Wednesday, July 7, 2010

Trip Report: Mount Lindsey

The following events transpired during the 2010 4th of July Weekend. What you are about to read involved one 14,042 foot mountain, seven friends and three dogs.

It all started back in the Spring when everyone received an email saying "Hey! Let's all hike this mountain together!". This particular peak had been selected for its seeming ease in comparison with other 14ers in the area. The original plan was to do it over Memorial Day Weekend. As we approached that time, there was still a lot of snow on the mountain so we postponed the trip to the 4th of July weekend. Good move.

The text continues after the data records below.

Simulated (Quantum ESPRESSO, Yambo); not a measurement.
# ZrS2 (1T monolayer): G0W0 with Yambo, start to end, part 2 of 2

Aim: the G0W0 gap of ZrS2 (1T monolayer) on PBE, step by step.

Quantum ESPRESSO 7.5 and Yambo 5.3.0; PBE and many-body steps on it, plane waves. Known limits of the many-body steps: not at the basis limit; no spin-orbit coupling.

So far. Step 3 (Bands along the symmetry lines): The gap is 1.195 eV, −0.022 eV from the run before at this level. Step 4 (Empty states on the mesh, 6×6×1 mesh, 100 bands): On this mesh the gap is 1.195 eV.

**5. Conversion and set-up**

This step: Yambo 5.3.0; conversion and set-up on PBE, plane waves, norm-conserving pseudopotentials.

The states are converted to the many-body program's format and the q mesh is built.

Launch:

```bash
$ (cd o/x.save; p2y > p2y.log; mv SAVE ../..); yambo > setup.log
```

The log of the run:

For reference, here's a picture, albeit small, of the profile of Mt. Lindsey:

The anticipated weekend in July arrived and found us all traveling on Friday: Chappy and Christa from Kansas, Josh and Kalyn from East TX, Reuben from West TX, and us from NM. Reuben had driven from TX to stay with us the night before and traveled the rest of the way to CO with us. Here is how packed down a 4Runner is with 3 adults, 2 dogs, and a whole lot of camping gear:

Josh and Kalyn arrived at the campsite first, followed by us about a half hour later. Due to a late start, Chappy and Christa didn't arrive until much later in the evening. Once they arrived, we helped them set up their tent and then we all went to bed to get rest before our ascent that would start in the morning.


Saturday was the big day! Due to not having a watch myself, the times below are based on estimations and reports of time from other hikers who did have time pieces.

4:00 AM

Wake up, eat, get ready for the climb, load in truck and drive to trail head. We had to get on the trail so early in order to be off the summit by 1pm at the latest in an effort to avoid afternoon storms for which Colorado's mountains are notorious.

5:30 AM

Hit the trail head (10,700 feet). Also unloading at about the same time was another group of hikers. These folks were decked out with all kinds of fancy gear including ice axes, crampons, etc. We wondered if they were better-prepared or way over-prepared and the possibility of the former was somewhat intimidating. Only time and our observation of the trail would tell. GULP! Here are some pictures of the beginning of the journey:

People From Left to Right: Maggie, Leni, Josh, Reuben, Kalyn, Chappy, Christa
Dogs From Left to Right: Sierra, Lucy, Maya

Gorgeous Mountain in lower right corner

7:00 AM

After the meadow, crossing a freezing river, and having a search party for a "missing camera" (it had really just been moved to another pocket - no worries) the trail started to steepen. Like serious steepness.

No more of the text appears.